The following
interview with Gary Kelly in
Business Traveler News should be of interest to Lonestar and the other members of the "Flat Earth Society" who keep asking "What does AirTran bring?" and fantasize about a separate 717 operation. Here is an excerpt:
BTN: You said you see a few dozen cities where you can expand. Is that independent of AirTran?
Kelly: I think it is, in the sense that after almost 40 years we served just 72 cities. With or without AirTran, we have all these additional cities that we'd consider.
The point is that AirTran improves the prospects of adding those new cities faster and more profitably. If you think about Atlanta as an example, they've already got that business up and running for us at 200 flights a day. I'm not sure, absent the AirTran deal, when we might add Atlanta—and it could be never.

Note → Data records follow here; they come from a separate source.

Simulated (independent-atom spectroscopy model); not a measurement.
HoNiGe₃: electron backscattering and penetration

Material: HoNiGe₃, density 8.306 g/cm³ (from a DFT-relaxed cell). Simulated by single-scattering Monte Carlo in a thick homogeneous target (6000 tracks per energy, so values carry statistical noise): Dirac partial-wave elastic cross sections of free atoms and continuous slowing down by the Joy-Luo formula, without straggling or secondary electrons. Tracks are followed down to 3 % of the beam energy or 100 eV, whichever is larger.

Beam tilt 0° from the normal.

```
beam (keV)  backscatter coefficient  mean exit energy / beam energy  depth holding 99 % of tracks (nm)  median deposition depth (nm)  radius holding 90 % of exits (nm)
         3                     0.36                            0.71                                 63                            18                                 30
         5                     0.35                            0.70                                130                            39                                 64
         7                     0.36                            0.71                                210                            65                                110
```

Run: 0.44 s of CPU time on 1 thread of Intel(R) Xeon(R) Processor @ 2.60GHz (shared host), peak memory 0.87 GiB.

The other thing that AirTran does is that we've got the [Boeing] 737-700 sweet spot in our fleet. We're going to augment that with a bigger airplane, and we're also going to augment that with a smaller airplane for the sole purpose of serving smaller communities with less frequency. That is a market that we had been unable to crack, if for no other reason than we felt like we didn't have the right airplane for it, and it's really tough to take that first step. It takes a lot of effort to bring a new aircraft type onto the property. By definition, you're only going to have a handful of airplanes, and in the beginning it only provides some incremental contribution at best.
Here, we're stepping into a business: They've got it up and running, they've got 86 airplanes, and they've already plowed that ground. We can take what they've got, put the Southwest brand on it, plug it into our much larger network, then grow it from there.
AirTran does a number of different things for us and that's why we think it's such a compelling opportunity.